Why the FY2027 Budget Deserves a Second Look

Why the FY2027 Budget Deserves a Second Look

By Rickford Kirton

Former Deputy Mayor, Town of Bloomfield

Op-Ed Disclaimer: The following is an opinion piece submitted by a trusted community member. The views and opinions expressed herein are those of the author and do not necessarily reflect the official editorial position or investigative findings of the Bloomfield Community Dispatch.
Rickford Kirton, Former Deputy Mayor of Bloomfield

Bloomfield residents have successfully petitioned the FY2027 budget to referendum, giving voters an opportunity to weigh in directly on one of the most important decisions facing our community: how public dollars are spent and whether the adopted budget reflects the priorities residents expect.

This referendum is not about politics.

It is about affordability, transparency, accountability, and whether the Town has struck the right balance between services, administration, and taxpayer impact.

The Town Council adopted a FY2027 budget totaling approximately $118.4 million, representing an increase of roughly $4.8 million (4.25%) over the prior year budget. Officials have emphasized the 3.07% mill rate increase, but many residents believe that figure alone does not tell the complete story because Bloomfield remains in Year 2 of the four-year revaluation phase-in.

Impacts Greater Than the Advertised 3.07%

For example, a property that experienced a 51% assessment increase could see an estimated overall impact approaching 7.44% when the revaluation adjustment is combined with the Council-approved budget increase.

Properties with 60% assessment growth could approach 9.11%, while assessments increasing 65% to 70% could experience impacts ranging from approximately 10% to nearly 11%.

This distinction matters because much of the public discussion has focused on the 3.07% figure, while many taxpayers may ultimately experience something significantly different depending on reassessment changes.

Budget decisions affect more than homeowners. Property taxes and operating costs can influence rents, commercial costs, housing affordability, and the broader local economy.

A Community-Wide Conversation

Many residents have also asked whether spending priorities deserve additional review and whether administrative growth has kept pace with affordability concerns facing taxpayers.

The adopted budget keeps Operations & Communications near $670,000, while Information Technology exceeds $1.4 million. Residents are not questioning the existence of these departments; they are asking whether spending levels reflect current affordability realities and whether resources are aligned with essential services and long-term priorities.

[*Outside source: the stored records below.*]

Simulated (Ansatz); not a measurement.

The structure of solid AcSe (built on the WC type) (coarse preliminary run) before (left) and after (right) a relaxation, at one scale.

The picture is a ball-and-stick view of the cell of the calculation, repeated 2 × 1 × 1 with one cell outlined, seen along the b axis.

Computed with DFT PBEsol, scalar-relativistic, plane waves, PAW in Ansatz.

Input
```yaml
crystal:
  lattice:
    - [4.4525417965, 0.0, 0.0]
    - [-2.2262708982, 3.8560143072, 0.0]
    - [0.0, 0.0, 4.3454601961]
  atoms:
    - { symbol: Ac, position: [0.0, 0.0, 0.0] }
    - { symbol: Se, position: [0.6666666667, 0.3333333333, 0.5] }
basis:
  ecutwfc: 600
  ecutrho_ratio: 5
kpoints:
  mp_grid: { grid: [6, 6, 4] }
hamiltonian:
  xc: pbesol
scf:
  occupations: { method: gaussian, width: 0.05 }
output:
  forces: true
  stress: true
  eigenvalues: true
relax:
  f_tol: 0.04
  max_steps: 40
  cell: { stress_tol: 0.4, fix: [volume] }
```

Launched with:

Rising Costs and Reserve Depletion

Another area drawing significant attention is the Metropolitan District Commission (MDC) cost increase.

The FY2027 budget projects MDC costs at more than $4.23 million, representing an increase of approximately 15% from the prior year. Residents deserve a clear explanation regarding why Bloomfield is projected to experience an increase of this magnitude and how it compares with other municipalities within the Metropolitan District.

At the same time, the Town plans to utilize approximately $3.665 million from fund balance reserves to support the adopted budget. Reserve usage can be an appropriate financial tool, but taxpayers should reasonably ask whether continued reserve usage combined with rising taxes represents the best long-term path forward.

Residents understand that quality services, infrastructure, public safety, recreation, and long-term planning require investment.

A Question of Priorities and Balance

The question is whether this budget reflects the right priorities, the right level of administration, and the right balance between services, affordability, and taxpayer impact. These are legitimate policy questions that deserve public discussion.

The referendum effort itself also reflects significant public participation. The petition required approximately 1,136 signatures, representing 7.5% of Bloomfield’s registered voters. On May 18, a total of 1,226 signatures were submitted for review. The signatures are currently undergoing the required verification process.

Photograph documenting the FY2027 budget referendum petition submission.
Documentation of the referendum petition submission on May 18.

We did not petition this budget because we oppose investment in Bloomfield.

We petitioned it because we believe affordability matters.

We believe transparency matters.

We believe accountability matters.

The referendum now gives residents the opportunity to decide whether this budget reflects the right priorities, at the right cost, for the Bloomfield we want to build.

Comments

  1. There is still a lot of lard in this budget. It can be excised without hurting services. Kevin Gough complained that people were offering no ideas about what to cut. Nothing could be further from the truth. If anyone was keeping track, I'm sure there were over $2 million in cuts recommended.by citizens. If the referendum produces a NO vote, the Council should review all the public comments, spoken and written. They need to listen. They don't. The biggest single offense, and the one spoken of most often, was a budget item as well as a legal issue. The Council needs to deal with an over-compensated Town Manager by cutting his salary and benefits. They also need to terminate his employment and choose another. How many times do they need to be reminded that the man is illegally employed by virtue of his non-residence and failure (his and the Council's) to abide by our town charter?